During the Novell Linux Desktop press tour, I frequently used an analogy to surfing for Linux on the desktop. What I would say is essentially that desktop Linux is like a wave heading for the shore: Microsoft really cannot stop it from happening, and it presents a very real threat to their desktop dominance. But a company like Novell has to be realistic about what open source on the desktop really is, and that it is not Novell. Instead, Novell is one of the companies surfing that wave and hoping to ride the wave all the way in to shore.

Let me risk belaboring the simile. Other companies have already wiped out or bailed, having caught the wave too early. Other companies may catch the open source wave too late. Microsoft surely sees that wave, and that’s why Ballmer is recently so vocal about Linux, and Microsoft is so strong on their anti-Linux FUD campaign.

Linux on the desktop has challenges still to overcome. The technology–the platform, the desktop environment, and several of the standard must-have applications–is certainly mature enough, but there are yet areas to conquer. The OpenOffice.org office suite is still not clean enough to satisfy a lot of avid MS Office users. And the ISV’s are not all on board with software (on the personal side think Quicken, iTunes, Audible.com, etc.; on the business side, it’s line-of-business applications and vertical applications). Yes, open source alternatives exist, and are growing in maturity, but I am not an idealist who thinks that open source is always the best option. Business usually want someone to back their mission-critical systems.

It’s essential for the companies surfing the open source wave to stay legitimate when talking about the software they are offering. That is especially true when dealing with a high-interest topic like desktop Linux. Everyone seems to want what Nat Friedman calls “the David and Goliath story.” The high interest becomes a breeding ground for sensationalism.

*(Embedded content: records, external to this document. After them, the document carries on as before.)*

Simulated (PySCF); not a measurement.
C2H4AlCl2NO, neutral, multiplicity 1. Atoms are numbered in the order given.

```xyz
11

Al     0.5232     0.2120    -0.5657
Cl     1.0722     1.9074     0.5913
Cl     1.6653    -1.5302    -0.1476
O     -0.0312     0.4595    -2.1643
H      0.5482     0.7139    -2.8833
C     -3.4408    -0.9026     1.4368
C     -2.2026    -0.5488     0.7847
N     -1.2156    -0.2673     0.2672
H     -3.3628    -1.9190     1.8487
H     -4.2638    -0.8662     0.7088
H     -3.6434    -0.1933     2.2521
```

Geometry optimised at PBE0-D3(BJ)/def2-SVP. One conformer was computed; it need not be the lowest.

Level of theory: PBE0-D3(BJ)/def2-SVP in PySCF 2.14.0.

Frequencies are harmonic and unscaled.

Consequently, in most of the press tour for Novell Linux Desktop, I made very clear that Novell Linux Desktop 9 is not the product that will break Micrsoft’s back, and that Linux and Windows will need to cohabitate in the enterprise environment for many years to come. That’s just common sense: Windows is entrenched, Linux is up-and-coming, and Microsoft is a very agile 1,200 pound gorilla (Yes, that’s 1.5 800lb gorillas, or three 400 pound gorillas.) Microsoft has deftly changed strategies when market conditions changed in the past.

All that said, naturally, I was disappointed to see an online article by Liam Lahey trying to make a David & Goliath story of our announcement:

Novell said it doesn’t rule out the general replacement of Microsoft Windows and other proprietary operating systems with its Linux Desktop. Most users do, but that hasn’t squelched Novell’s enthusiasm.

That is a disappointing interpretation of our announcement. Especially, since Mr. Lahey had spoken to several Novell personnel. Had someone at Novell given him the wrong idea? I sent out a note to the others he interviewed, expressing my concern about the angle of Mr. Lahey’s coverage. Ladd Timpson, Novell Worldwide Director for Channel Marketing, responded:

Indeed. It’s not the message that was emphasized by any means. He said what he wanted to say.

This shows the climate of the industry right now. We have a large vendor, Microsoft–who has so dominated the desktop and office software market, and used such aggressive tactics as to garner anti-trust lawsuits in several countries–and an emerging rival technology, Linux. People are so eager to see the story unfold a specific way that they sometimes jump to firebrand conclusions about what is really going on.

Most of the coverage from the press release and tour has been spot-on, and it’s been a very rewarding week. So, while I was disappointed with Mr. Lahey’s coverage, his approach to the article does show that even when you take what should be a very even-handed and straightforward approach to talking about Linux (or any other high-interest open source product), you should expect some media exaggeration will still happen.